“It is not possible to be a disciple on your own….”

April 2, 2006 @ 11:13 am

“It is not possible to be a disciple on your own.” These words have run through my mind many times since I first read them in 2001 after first reading them in the booklet produced by Community of Christ called Seekers and Disciples that year. When I first read these words, I subtracted them from their larger context. In doing this I became upset and wondered how anyone could possibly say such a thing. I read these words out of context and expanded upon what they mean to a point that the authors of them did not intend. These words come from the following statement:

It is not possible to be a disciple on your own. You cannot be a solo Christian. You have to enter and become part of a community. The first thing that Jesus did was gather a community of disciples around him whose task was to learn, share with each other, and together serve others.

Andrew Bolton and Anthony Chvala-Smith, Seekers and Disciples, Bob Kyser ed., Witnessing Disciple Series (Independence, Mo.: Herald Publishing House, 2001), 31.

In 2001 I felt that the statement was one that excluded those who could not be in community for reasons outside of their control. Knowing both of the authors I can not believe that this was their intent. Also with insight that I have gained over the past few years I realize that this statement is truly a reflection of what humans are called to be. We are called to be in community. This call for humans to be in community is found in many places both in secular and sectarian sources. It is a fact of who we are. Within sectarian sources we can find in the scriptures of many traditions examples of community, seldom if ever do we find examples of people truly being outside of community. Yes there are those who are physically alone, and yet they are part of a community in the greater sense. We also find many sectarian groups forming community or promoting community. The theology found in Christianity about what it is to be human and also the concept of a triune god calls those of the Christian tradition to be in community. (for a fuller exploration please see “Humanity in Community” by Lyle Anderson II, final paper for Christian Anthropology, 8 December 2004.”)

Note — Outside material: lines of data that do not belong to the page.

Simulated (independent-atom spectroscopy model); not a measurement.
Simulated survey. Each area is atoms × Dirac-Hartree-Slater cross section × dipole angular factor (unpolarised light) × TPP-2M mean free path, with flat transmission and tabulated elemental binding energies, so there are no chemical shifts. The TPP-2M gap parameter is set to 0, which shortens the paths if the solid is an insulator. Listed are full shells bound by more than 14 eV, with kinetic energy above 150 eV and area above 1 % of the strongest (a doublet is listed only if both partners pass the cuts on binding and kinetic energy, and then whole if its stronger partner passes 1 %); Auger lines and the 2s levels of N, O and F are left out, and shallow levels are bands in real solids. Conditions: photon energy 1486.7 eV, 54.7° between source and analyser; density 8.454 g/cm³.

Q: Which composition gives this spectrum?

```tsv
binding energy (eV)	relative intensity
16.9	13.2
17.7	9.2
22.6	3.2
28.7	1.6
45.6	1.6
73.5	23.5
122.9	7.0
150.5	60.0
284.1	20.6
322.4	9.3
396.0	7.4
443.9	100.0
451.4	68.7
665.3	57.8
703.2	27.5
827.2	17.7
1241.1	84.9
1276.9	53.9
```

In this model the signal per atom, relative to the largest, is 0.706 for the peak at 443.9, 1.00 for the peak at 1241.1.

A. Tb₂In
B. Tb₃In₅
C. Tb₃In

Within the secular world we can find many examples and need for community. It is found expressed in various ways in our media, both expressions of right and wrong relationship in community can be found (again I refer you to my paper). We can also find it in our academic studies. The clearest example of this comes from the insights I gained in my undergraduate course of “Social Psychology.” The course in and of itself is interesting to reflect on, as I was studding social psychology and yet for the most part “alone” in doing so. I was taking the course online with my favorite psychology professor, as the class version was with the professor that I did not learn as well from. Thus as I took this course I explored this topic alone with the aid of a few books and a syllabus and a bit of feedback on papers turned in. No contact with others taking the course, and only brief contact with the professor. I believe it was for my final paper, but it may have been early, one of the questions I had to respond to was something like is society needed for humanity. The answer was yes. In most basic sense all that is needed for humans is the brief societal contact for reproduction, but for humanity society as a whole is truly needed. Without society we would not be human as we understand it today. We would not have the collective knowledge that we do have, we would not have the technologies that we have, the languages… Everything we know of being human comes from being in society, if we had never had society beyond enough to reproduce, we would not live as long, we would not advance in understanding, for each individual would have to figure out everything on their own without help, support or the knowledge of those who came before.

Society in a sense is community, though society is not a healthy community. It is a community of communities of communities… It is a community of many wrong relationships and some good relationships. It is the call of Community of Christ, and I am sure many other Christian tradtions, and many of the other world faith traditions to build right relationships in community, to heal wrong relationship. In truth, I do believe it is the call for all humans as made in the image of the Divine to be in right relationship in community. Someday through the hard labors of all we will establish that true community, a commity of all that is a community of joy, hope, love and peace, the Peaceable Kingdom, yea even Zion.